I’ve been clean for nearly a year now. After a life-crushing addiction that spanned the majority of my university studies, I managed to break free, to step back, put my hands up and say “You know what, Blizzard? We’ve had some good times, but this is where we have to part ways. It’s not that I don’t love you. It’s just that, you know, I haven’t really left the house in a few weeks. I think… no, I know, there used to be life outside. I used to do things. I used to go outdoors, I used to talk to people about things other than ‘phat loots’ and class imbalances. I’m pretty sure I used to go to lectures.” At which point, the big B simply looked at me with a smug, all-knowing expression that simply said “Whatever. You’ll be back.”
I didn’t go back, though. I rode it out. There were tough times, I can’t lie about that. Lulls in the game industry where I had nothing else to play, when the WoW box sat there on my shelf taunting me. Like many other recovering addicts, I pulled through. Finally, I’m proud to say, I shook the addiction.
Then something terrible happened. There was an advert, you see. I normally just drown them out, but this one was different. It had Bill Shatner in it, wearing some kind of robe. He was talking about his Shaman. “Please Bill, no!” I cried, shielding my face from the horror that my television was subjecting me to. Once it was over, I emerged from my den of cushions, confused, scared and feeling a distinct sense of betrayal. Captain Kirk had just told me to come back to WoW. That isn’t cool, Bill. I would have expected this kind of betrayal from Mark Hamill – the man genuinely has nothing better to do – but YOU, Bill? Why would you turn your back on us like that?

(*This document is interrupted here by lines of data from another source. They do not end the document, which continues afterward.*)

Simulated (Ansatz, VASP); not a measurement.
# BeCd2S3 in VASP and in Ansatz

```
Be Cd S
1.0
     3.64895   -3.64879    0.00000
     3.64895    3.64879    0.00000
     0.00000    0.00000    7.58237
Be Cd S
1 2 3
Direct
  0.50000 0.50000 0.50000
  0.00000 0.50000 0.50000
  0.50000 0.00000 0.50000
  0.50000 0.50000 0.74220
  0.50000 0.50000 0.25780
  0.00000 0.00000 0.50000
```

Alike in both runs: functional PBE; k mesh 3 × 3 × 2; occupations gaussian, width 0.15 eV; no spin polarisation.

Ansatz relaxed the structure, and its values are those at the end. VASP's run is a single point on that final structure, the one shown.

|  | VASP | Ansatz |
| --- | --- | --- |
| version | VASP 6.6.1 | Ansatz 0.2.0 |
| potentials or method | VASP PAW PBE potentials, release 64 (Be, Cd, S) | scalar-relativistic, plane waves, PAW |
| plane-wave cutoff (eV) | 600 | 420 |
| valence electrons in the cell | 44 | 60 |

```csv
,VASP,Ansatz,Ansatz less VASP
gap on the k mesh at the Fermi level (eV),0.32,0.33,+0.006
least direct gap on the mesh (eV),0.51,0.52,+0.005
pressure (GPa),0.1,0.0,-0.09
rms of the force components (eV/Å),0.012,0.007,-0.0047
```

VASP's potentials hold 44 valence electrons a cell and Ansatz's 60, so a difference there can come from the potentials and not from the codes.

Anyway, once the melodrama subsided, I went about my daily life and tried to forget what had just happened. Then there was a booming voice from my television. I know this voice. It’s a voice that has guided me through many dark days. I look up with dawning terror at the sight of Mr T… performing the voice over for his WoW character. Telling me about the adventures he is having. “Come back, Chris,” he says to me “everything’s cool. We can party in Orgrimmar together. All you have to do is pop that disk back in. Just let go. We miss you.”
What in the name of God are Blizzard thinking? This kind of behaviour is simply unacceptable. How many recovering addicts are out there, right now, feeling their resolve slip away as Mr T’s commanding, rough voice tells them “Log in, Foo’! Your guild is missing a priest!”.
This is not right. The world just became a darker place. A darker place where I’m not allowed to watch television any more.